Historical facts confirm us in the most revealing way, the continuous necessity of the man to be able to communicate effectively with people of different cultures. Archaeological findings revealed that commercial ambassadors of Late Bronze Age Midle East Kingdoms were able to communicate in various languages and dialects in order to promote their goods. King Mithridates of Pontus, in 3rd Century BC, was very famous for his multilingual skills as he was able to speak in about 22 different languages, while the average Roman citizen was able to communicate in at least 3 languages.

The United Europe, as a fundamental political fact of the modern world, is a multinational institution, and of course a multicultural and multilingual living organization. The main challenge for the citizens of the United Europe, is the challenge of multilingualism: the challenge to motivate and to create opportunities for  the European citizens to learn more languages, to understand and appreciate more deeply and effectively the  cultural diversity, and mostly the human dimension of the nations they live together, work together and co-decide on a variety of topics.

The term multilingualism refers both to a situation where many languages are spoken in a certain geographical area, and an individual’s ability to use several languages. Multilingualism with both concepts, recognized  by the European Treaties, is a key feature of Europe and reflects the diverse cultural and linguistic reality of Europe. Thanks to this, the European institutions are more accessible and transparent to the citizens, which is a guarantee of democratic functioning

European Union has established multilingualism as a undisputable right. It’s policy on multilingualism is based on three objectives: Firstly, to encourage the language-learning and promotion of linguistic variety in societies. Secondly  to promote a healthy multilingual economy and finally to give to citizens an access to the legislation and the official administrative functions of the European Union. Furthermore, to handle multiple languages not only develops you as a person but the languages themselves.  Each EU language enriched by the mere fact that co-exists with dozens of others. This interactive process benefits all concerned countries and the language itself. As for the social benefits, once you learn another language, you avoid what it is also known as ” provincialism.”
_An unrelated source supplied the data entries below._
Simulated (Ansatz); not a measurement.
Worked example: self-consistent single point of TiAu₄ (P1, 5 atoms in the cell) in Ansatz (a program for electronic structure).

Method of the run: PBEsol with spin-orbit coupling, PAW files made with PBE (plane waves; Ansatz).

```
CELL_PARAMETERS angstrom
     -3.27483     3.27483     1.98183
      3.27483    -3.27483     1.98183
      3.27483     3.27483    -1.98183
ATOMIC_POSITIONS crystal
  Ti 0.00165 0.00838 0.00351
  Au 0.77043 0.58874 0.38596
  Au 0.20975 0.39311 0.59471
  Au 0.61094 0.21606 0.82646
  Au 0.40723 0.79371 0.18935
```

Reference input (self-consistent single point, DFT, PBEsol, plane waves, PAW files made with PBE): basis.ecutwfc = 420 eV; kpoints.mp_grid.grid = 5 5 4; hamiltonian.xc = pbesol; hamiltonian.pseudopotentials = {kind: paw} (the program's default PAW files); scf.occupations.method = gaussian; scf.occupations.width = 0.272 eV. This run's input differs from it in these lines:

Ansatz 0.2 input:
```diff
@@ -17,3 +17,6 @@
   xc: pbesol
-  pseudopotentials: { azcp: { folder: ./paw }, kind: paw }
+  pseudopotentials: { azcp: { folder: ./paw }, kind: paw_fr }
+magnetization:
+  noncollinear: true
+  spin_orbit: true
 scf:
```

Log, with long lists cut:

In a multilingual and multicultural united Europe, the development of intercultural communicative competence acquires major dimension. A citizen who communicates through open ways of thinking,  a citizen who builds relationships, mutual understanding and respect, regardless of the ethnic, linguistic or religious origins of his interlocutor, a citizen who is open and ready to adopt foreign languages as a mean of cultural integration, is  a citizen who strengthens the spirit of European citizenship and European consummation. Our ethical obligation is to follow this path and be open to the – today and future- multilingual reality.